Am I just getting old?  Or are things changing around us?  Have Facebook and Twitter and Tumblr and Pinterest and Scruff and Grindr and Growlr and Loopt all changed the way we do business?  I feel like they are making our lives shallow.  I feel like they have cheapened us.  And like we want nothing more than a quick status update or picture.  And, hey now, that's it.  Nothing beyond that.  30 seconds and I'm done with you. 

I am friends with, shall we say, a lot of people.  Young, old, odd, normal, the whole lot.  What about young people today who are actively engaged in searching out a long-term relationship partner.  Are there any?  I see plenty of status updates, pictures, and chatting but I don't see too many dates with fully engaged intentions of seeking out a relationship.  You know, the kind of relationships that will carry us way out into our 60s, 70s or even 80s.  Dare I go out on a limb here and say that I think we are happy with the way all of the aforementioned websites and apps have allowed us to not have to deal with the actual reality of 10-, 20, 30-plus year relationships.  I'll shoot you a picture but I certainly don't want to have to wake up next to you -- well, more than one or two mornings, anyway.  We don't have to work at anything anymore.  I will simply defriend you if I don't like you.  Well, either that or just "hide" you to avoid an actual, live, in-person conversation or confrontation about an issue. 

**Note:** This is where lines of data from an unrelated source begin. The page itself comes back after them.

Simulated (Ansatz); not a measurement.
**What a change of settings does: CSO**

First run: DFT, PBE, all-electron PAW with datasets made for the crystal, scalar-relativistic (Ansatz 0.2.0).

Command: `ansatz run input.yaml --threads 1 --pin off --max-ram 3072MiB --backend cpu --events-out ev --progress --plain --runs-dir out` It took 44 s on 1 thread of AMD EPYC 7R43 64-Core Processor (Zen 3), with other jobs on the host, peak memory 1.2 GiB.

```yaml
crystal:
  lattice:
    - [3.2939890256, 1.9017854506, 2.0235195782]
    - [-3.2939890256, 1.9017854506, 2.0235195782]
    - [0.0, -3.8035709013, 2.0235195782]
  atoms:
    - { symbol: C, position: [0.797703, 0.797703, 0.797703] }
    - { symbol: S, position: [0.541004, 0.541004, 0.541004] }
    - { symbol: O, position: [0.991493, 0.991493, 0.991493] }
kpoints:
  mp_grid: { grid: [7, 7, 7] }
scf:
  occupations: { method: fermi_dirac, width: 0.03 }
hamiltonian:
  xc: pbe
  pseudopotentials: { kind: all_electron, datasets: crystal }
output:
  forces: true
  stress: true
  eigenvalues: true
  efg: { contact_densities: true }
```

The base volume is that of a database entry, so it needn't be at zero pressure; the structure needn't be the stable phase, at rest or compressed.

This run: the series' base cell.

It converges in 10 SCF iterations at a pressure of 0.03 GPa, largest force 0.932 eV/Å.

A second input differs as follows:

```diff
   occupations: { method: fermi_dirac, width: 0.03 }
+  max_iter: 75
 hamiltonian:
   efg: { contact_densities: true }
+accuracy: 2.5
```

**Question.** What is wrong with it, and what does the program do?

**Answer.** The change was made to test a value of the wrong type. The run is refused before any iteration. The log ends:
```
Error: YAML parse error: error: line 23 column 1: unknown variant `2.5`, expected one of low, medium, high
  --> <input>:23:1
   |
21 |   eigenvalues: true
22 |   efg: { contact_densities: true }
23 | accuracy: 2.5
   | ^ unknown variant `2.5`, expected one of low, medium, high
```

I would guess that it is easier to handle the virtual life rather than real life.  It requires little.  It costs me next to nothing.  And I don't have to practice my communication skills.  I can tell you that I'm 40 when I'm actually 50 because the chances of us ever meeting are next to none.  I can say "LOL" or "WTF" because it's fast, easy -- and we all know what they mean nowadays.  I can "like" your status update or make a quick quip or snappy comment about your two sentences.  And leave it at that.  That's it.  The extent of our relations many times now.  Someone said to me a while back that "I'm too scared of real life to actually live it."  Virtual life is much easier. 

What do you think the long-term effect is on our world?  Our families?  Our homes and relationships?  Or work world?  What do you think that the family unit will look like in 50 years?  Or homes?  I think our homes will exist virtually rather than actually.  Humm.  Food for thought. 


Dave2 said...

I waffle. On one hand, I think the ease of forming online friendships is breaking down barriers every day, and our society if moving forward for the better because of it. On the other hand, personal communication is a dying art, so the bonds we form as humans are weaker than they've ever been. So we're moving forward into a brighter future together... we're just not doing it holding hands.

Humanity is nothing if not adaptable. I'm sure it will all work out in the end... but I have no idea what it will look like.

Jim said...

I heard a new phrase recently and I like it. In fact I'm going to use it more. When I am one-on-one with a person I want them to be "fully engaged" or fully "in person" with me. This means they must be "off the grid" of all social media and be fully present with me.

Mark in DE said...

Most of those websites have their place. Facebook allows me to passively stay in touch with 500+ people with whom I could never keep up with if I had to call them on the phone or see them in person. But looking for a long-term relationship partner is different. You're not trying to keep up with them, you're trying to get to know them. This must be done in person. People need to be mature and keep technology in its place.